In the old days, the dimensions of a television series was dictated by the scheduling of broadcast television. 21 or 42 minutes per episode, padded with commercials to make 30 or 60 minute broadcast slots. American television contained 13 or 26 weekly episodes per season. Generally speaking, a single episode was a designed as a fully-contained three-act story, with occasional two-part episodes. The cliffhangers that had been common in radio drama were carried over into the early days of television, but those mostly fell to the wayside. In many cases, a small amount of effort was given to character development and even character story arc, but the main story structure was wholly contained within single episodes.
Streaming television has freed television from the rigid dimensions of broadcast television. Episode length can be as short or as long as necessary. The number of episodes in a season can be whatever makes sense. Viewers do not necessarily need to wait a week between episodes. This has unleashed television writers and producers to experiment in all kinds of ways, and I would argue that what has emerged is a new format, which could rightly be considered a new art form.
A single story can now be told across an entire series. This makes the format longer than “film”, which has an average length of about two hours. This offers the possibility of significantly more depth, more detailed character study, and more complicated story. Yet in most cases, some adherence to the three-act episode is retained, leaving the viewer satisfied with the resolution of the episode story, but still eager to continue following the overall story of the season or series.
This means writers, producers, and show runners must make a number of creative decisions about how to balance episode story with overall story, and how much depth to devote to each. Have we been doing this long enough to know what works? I don’t think so.
Writers and creators are faced with a market that demands new television concepts with season-long stories baked in. That means character and story arcs must be planned in a fair amount of detail at the beginning, with at least some initial episodes written (as scripts or synopses). This is a much higher bar, but of course it has the potential for a much bigger pay-off.

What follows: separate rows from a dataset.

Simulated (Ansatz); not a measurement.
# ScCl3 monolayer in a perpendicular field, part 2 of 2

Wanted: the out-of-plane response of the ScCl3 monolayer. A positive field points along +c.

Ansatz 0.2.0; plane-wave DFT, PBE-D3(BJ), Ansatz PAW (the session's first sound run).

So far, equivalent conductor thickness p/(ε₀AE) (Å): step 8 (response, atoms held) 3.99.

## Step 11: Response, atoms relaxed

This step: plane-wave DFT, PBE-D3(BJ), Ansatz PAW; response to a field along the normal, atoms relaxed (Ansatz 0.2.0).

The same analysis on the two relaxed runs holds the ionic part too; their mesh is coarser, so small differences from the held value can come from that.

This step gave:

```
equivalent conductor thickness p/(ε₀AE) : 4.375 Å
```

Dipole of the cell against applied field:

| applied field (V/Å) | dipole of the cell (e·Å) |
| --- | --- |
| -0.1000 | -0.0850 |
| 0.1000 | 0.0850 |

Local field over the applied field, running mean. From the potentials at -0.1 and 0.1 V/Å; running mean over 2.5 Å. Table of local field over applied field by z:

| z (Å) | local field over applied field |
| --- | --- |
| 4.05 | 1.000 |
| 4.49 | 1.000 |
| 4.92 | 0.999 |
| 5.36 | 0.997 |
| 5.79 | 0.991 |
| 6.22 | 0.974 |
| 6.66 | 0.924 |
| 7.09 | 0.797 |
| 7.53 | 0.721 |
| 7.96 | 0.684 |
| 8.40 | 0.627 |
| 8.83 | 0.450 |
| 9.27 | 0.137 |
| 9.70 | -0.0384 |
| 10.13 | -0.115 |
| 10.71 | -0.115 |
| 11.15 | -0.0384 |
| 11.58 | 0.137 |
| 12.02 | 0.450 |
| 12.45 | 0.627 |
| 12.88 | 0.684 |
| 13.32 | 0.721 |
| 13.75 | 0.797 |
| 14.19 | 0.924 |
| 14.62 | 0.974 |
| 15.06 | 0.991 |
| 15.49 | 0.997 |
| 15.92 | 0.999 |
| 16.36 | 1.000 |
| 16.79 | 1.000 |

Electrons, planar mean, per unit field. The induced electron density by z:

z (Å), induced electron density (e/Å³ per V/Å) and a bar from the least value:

Update: I guess it’s really not that complicated. In writing, there are goals at every level. There is a story goal, there are scene goals, and there are character goals which may not be satisfied within the scope of a single story. In a series, there are episode goals, season goals, and series goals. Each episode has a beginning, a middle, and an end, even though season and series goals may not start or end within the particular episode. A season has a beginning, middle, and end, and so does a series (unless it gets cancelled). The real choice for show writers is to decide how much emphasis to place on the various storylines: episode, season, series, and character arc. This isn’t a new concept; there have always been secondary storylines in episodic television, and there must be a balance between them.
Update: I was just watching an episode of “Better Call Saul”, and it definitely didn’t have a beginning, a middle, and an end. It progressed the story, but nothing was started or wrapped up in the episode. Perhaps I noticed because I was only watching a single episode, and not binge watching.